The Osher Lifelong Learning Institute (OLLI) is holding their program, "We Are Still Here: Indigenous Peoples of The Northeast University Days," through September 29 "partly to remind people that the Mohicans didn’t die out. They’re still alive and out here [in Massachusetts].”

Pittsfield — The Osher Lifelong Learning Institute (OLLI) is sponsoring “We Are Still Here: Indigenous Peoples of The Northeast University Days,” which includes various art shows, music performances, and tours of historical sites, through September 29.

Katherine Kidd, a retired professor, and teacher at OLLI is a co-organizer of the series of events. “I think that erasure of Indian communities is a part of our history,” Kidd said in an interview with The Berkshire Edge. “There are plenty of history books that say that there weren’t any Native Americans in Western Massachusetts after 1781 when the Mohican community left. But we know that Native Americans have continued to live here. In the 1970s, Native American communities in Massachusetts started to be recognized. We’re holding these series of events partly to remind people that the Mohicans didn’t die out. They’re still alive and out here.”

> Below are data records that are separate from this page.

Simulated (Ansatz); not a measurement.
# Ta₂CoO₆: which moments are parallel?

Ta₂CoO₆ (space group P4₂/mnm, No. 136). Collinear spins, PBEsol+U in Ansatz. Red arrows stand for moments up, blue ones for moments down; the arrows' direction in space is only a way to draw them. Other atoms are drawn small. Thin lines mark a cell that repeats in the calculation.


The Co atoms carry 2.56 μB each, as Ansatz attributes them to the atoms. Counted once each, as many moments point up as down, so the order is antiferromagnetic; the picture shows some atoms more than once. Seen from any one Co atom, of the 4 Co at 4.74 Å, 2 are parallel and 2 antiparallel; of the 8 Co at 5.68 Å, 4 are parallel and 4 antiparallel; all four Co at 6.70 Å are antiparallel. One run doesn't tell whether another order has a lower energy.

Kidd said that, throughout history, Massachusetts would sponsor actions to obliterate Native American communities. “In Massachusetts, from the 1690s to the 1750s, people got paid about $3,000 to show that they had gotten rid of some Native Americans,” Kidd said. “It was a scout bounty that was paid by the Massachusetts Bay Colony. We have books that tell us there were not Native Americans in New England, but now we have 10 federally recognized tribes in New England.”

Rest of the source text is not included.